I am a combination of nerding it and winging it. If an upcoming test feels like a challenge and threatening, I definitely nerd it. The rest I can wing. Old age and death are in the "nerding it" category. KC was the way, I hoped. When I could no longer defend my faith to myself, I was very freaked about being forced to wing my death. And not just that, but being forced to have this challenge hanging over me for the whole rest of my life. No weekend fun, in other words!

I am trying my best to relax, but I do think of old age and death very often, although it's counterproductive.

How do you handle it, Kalisurfer?
Kalisurfer
QUOTE (Dhyana @ Jul 6 2006, 03:48 PM)
Old age and death are in the "nerding it" category. KC was the way, I hoped. When I could no longer defend my faith to myself, I was very freaked about being forced to wing my death. And not just that, but being forced to have this challenge hanging over me for the whole rest of my life. No weekend fun, in other words!

I am trying my best to relax, but I do think of old age and death very often, although it's counterproductive.

How do you handle it, Kalisurfer?
*

That is a very good question Dhyana, and I wish I could say, “Yes, I have a handle on Death, that I know exactly what will happen and that I have no worries about when it happens!” I can go back in time and remember my worries as a young Catholic, that I do everything possible to go to heaven and not be stuck forever in Hell or have to experience that temporary strange place called Purgatory. I mainly was worried that my whole family (except my alcoholic Uncle Gus who always told dirty jokes) would end up in Heaven and I did not want to be left behind! The devotee years brought some certainty into the picture again, I mean once you got initiated, followed the four regulations and did your service with love, well you were insured a good birth in a Vaisnava family if not one in a higher planet at least when the time came. Then of course comes the day of reckoning when you question this philosophy and become independent of a true belief system that puts the meaning of death at the front door once again with question marks attached to it.

I did have a near death experience when I was 19, though it was due to an overdose of drugs at the time and was full of hellish images and perceptions, it did conclude in a very peaceful state, the whole floating in a white light tunnel experience that you may have heard about, before regaining consciousness from the coma. At that time, I was pretty much an agnostic, giving up on my Catholicism, and according to any religious tradition, I was definitely a young sinner in terms of what I was doing in my life. But that experience drew me in into Eastern philosophy, and at least gave a basis for what it may be like at the time of death. No Yamadutta’s came in the end to throw my punk ass into some hellish planet, though no angels were present either. The experiences provided no answers, but seemed to give a personal overview that the experience may not be so bad as long as the cause is not some drug induced overload to the body and soul.

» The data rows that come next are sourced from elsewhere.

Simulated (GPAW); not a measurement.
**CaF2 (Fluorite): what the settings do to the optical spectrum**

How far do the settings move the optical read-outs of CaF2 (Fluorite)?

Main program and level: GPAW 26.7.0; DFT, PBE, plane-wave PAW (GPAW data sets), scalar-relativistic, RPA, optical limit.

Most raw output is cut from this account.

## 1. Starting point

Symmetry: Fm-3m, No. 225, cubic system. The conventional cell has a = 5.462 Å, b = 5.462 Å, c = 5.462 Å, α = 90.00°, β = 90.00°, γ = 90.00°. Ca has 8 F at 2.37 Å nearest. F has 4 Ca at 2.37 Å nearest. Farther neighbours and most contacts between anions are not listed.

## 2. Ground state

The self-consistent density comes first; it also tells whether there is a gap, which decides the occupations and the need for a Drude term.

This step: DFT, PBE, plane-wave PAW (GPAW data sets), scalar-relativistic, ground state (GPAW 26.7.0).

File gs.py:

Reading the book “The Tibetan Book of Living and Dying” by Sogyal Rinpoche was a pretty intense look at the death experience from a Buddhist perspective. They have made it into a scientific art form, recognizing and knowing the stages of death, having certain prayers/mantras to say at these certain stages. With the help of a trained Lama, some Buddhist can pick their time of death, go into a Lotus position (if physically possible) and practice the procedures of leaving the body by lessening the breath and letting go of the organs that keep us alive. Their explanations of the different Bardo’s one goes through up and unto the mind essence merges with the final state, well…is pretty lucid and compelling. But I am not a practicing Buddhist, so I do not know how this could apply to me or to anyone who is not one.

Can we have death as a topic of mystery, without a clear explanation of what it is, will be like and what to expect and still come to terms with it without fear? Is death the greatest marketing agent for religious institutions? I ask these questions often.

I am moved when I read about how ISKCON devotees deal with leaving their bodies early, how they read a lot of Bhagavatam and Gita while listening to tapes of Prabhupada and kirtan, having devotees visit and chant with them, and how at the end, people chant and put Ganges water on them before they leave their body. I am unsure what I would do if I learned tomorrow that I had only a few months to live. Would I go back to a pure Krsna Conscious mode to prepare myself, or would I mix traditions in getting ready for the end?
It is such a personal intimate choice to make, but I do know that it will not be the end entirely, that the process of life in other states and forms will continue, but that is a personal belief, something based on that experience so many years ago.

I am sure anyone fixed in one belief would read this and shake their head in disbelief that I do not have much faith in one religions answer to the death experience. That is the chance one has to take when at war with fundamental absolutism and easy answers to the most perplexing questions a human can ask about…life and death.

I am continuing to learn about life and death, I absorb what all the traditions and non-traditions have to say about it. Yes, it means no free weekends with unlimited fun, but it also keeps the mystery alive without fear, full of possibilities and magic yet uncovered.

Now if I could only channel my fun loving uncle Gus and get some real answers!!!